Monday, July 25, 2011

The Norwegian Massacre

While the response of the Left to the Norwegian massacre is fairly predictable and opportunistic, there is also evidence that there are some on the Right willing to indulge in similar double standards. On the Left there is a palpable sense of relief that the spree killer was white and clearly identified with the Right. It enables them to trot out the old clichés about neo-Nazis and the internet, it tars with the same brush all those who have concerns about multi-culturalism (presumably not those of us who are dark-skinned though), and they can have a pop at Norway for being xenophobic enough not to want to be sucked into the EU. All so predictable and all so boring.
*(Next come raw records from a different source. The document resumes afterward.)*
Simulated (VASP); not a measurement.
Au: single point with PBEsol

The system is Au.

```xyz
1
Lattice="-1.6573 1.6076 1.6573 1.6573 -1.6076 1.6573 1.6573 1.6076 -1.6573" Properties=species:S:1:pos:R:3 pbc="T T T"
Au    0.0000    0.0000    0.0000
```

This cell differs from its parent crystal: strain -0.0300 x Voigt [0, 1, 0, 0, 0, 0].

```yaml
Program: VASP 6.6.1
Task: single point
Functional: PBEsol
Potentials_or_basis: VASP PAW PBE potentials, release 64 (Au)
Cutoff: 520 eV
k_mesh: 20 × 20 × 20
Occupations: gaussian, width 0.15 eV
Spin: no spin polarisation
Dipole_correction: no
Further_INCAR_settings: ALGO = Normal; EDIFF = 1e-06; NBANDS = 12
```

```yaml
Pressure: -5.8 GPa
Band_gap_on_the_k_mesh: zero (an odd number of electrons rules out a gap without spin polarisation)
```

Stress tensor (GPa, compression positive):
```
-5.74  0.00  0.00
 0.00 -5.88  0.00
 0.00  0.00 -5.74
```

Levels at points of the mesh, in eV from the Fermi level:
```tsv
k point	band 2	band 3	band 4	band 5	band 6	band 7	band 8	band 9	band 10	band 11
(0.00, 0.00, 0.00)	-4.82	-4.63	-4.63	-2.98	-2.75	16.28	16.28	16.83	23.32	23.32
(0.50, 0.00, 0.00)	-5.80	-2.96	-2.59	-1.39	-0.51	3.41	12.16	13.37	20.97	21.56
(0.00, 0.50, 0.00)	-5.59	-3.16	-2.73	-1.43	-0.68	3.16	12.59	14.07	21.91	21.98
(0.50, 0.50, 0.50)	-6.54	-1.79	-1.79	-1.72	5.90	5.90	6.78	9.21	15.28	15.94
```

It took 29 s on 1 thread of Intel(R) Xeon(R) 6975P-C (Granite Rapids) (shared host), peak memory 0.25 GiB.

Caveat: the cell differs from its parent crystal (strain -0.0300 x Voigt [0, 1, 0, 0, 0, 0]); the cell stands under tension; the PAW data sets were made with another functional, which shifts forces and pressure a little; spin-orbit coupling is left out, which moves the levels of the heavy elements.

On the Right, however, we have a parallel story. While few outside of Stormfront or other Nazi forum will applaud Anders Behring Breivik for his actions, there are some who will use the attack as a means of getting back at what they see as a corrupt, liberal society. They will suggest that it is the closing down of discussion on multi-culturalism that is at fault here. They will reason that Breivik was robbed of legitimate avenues of protest, that his views have been marginalised and criminalised so that an explosion of violence was inevitable – if not from Breivik, from some other deranged individual.


The mistake being made by both sides is to give credence to Breivik’s rationalisations for his actions. There are no rationalisations. We need to look at the psychological defects in Breivik to understand what drove him to his spree. In ‘Lone Wolf’, one of the few books on the subject of spree killing, a number of commonalities emerge from the individuals profiled: delusions of grandeur, paranoia, difficult relationships with parents (especially the father), a degree of social isolation etc. So far there’s no evidence that Breivik deviates too far from this profile. Like other racist spree killers – Benjamin Nathaniel Smith, Bufford Furrow, Baruch Goldstein – Breivik had rationalisations for his actions, but to credit these with having wider significance is to miss the point that he was primed to go off.

For those on the Left there is always the feeling that we should take note of the rationalisation for Islamic terrorism – whether this is said to be because of Western actions in Islamic countries, Israel/Palestine or simply at a way of getting back at a decadent civilisation that marginalises Muslims. On the Right these rationalisations are rejected, but there is a willingness to listen to the purported reasoning behind Breivik’s actions – a feeling that his culture was under attack, marginalisation of Christianity, disgust with a decadent and sick society, mistrust of Western politicians. These are the same rationalisations, the same complaints and the same wallowing in a feeling of victimisation. It’s interesting to note that it is reported that Breivik referred to his actions as a ‘martyrdom operation’.

Breivik was following the same multi-culturalist script as Islamic radicals. He had the same psychological defects – an ability to murder at random, to view people as legitimate targets because of where they are, to want to die to preserve his culture or religion. This isn’t politics, this is abnormal psychology fed by a culture of victimisation and a focus on race/religion/culture as a holy trinity more important than anything else.

Is there a way of stopping this happening again? No.
Is there anything that we can do? Yes, carry on as normal.
What lessons do we learn? That an open society gives its enemies the means to attack it, but to clamp down on discussion gives credence to those who want to turn murderers into prophets and martyrs.

2 comments:

Span Ows said...

Good post, came here via your comment on Autonomous Mind blog. I suspect you are right and your conclusions are fine but the point is that this WON'T happen, the ruling elite WON'T allow us to "carry on as normal"; isn't that one of the points AM was making?

On another blog I read the comment that the shooter was probably acting on what he perceived as the only way to make the elite listen to his complaints and act on them (learned from violent Islamists)

Contrarian said...

I agree. The establishment will always take advantage of a crisis, especially one so shocking. They'll use it in the same way they have used Islamist terrorism - to clamp down on civil liberties.

However, the point I am making is that there are some on the other side who will do themselves no service by also attepting to score political points off the back of this. There are lots of legitimate concerns, but to seek to bolster them by saying that Breivik was driven to his actions by these is to miss the point that this was essentially a random event.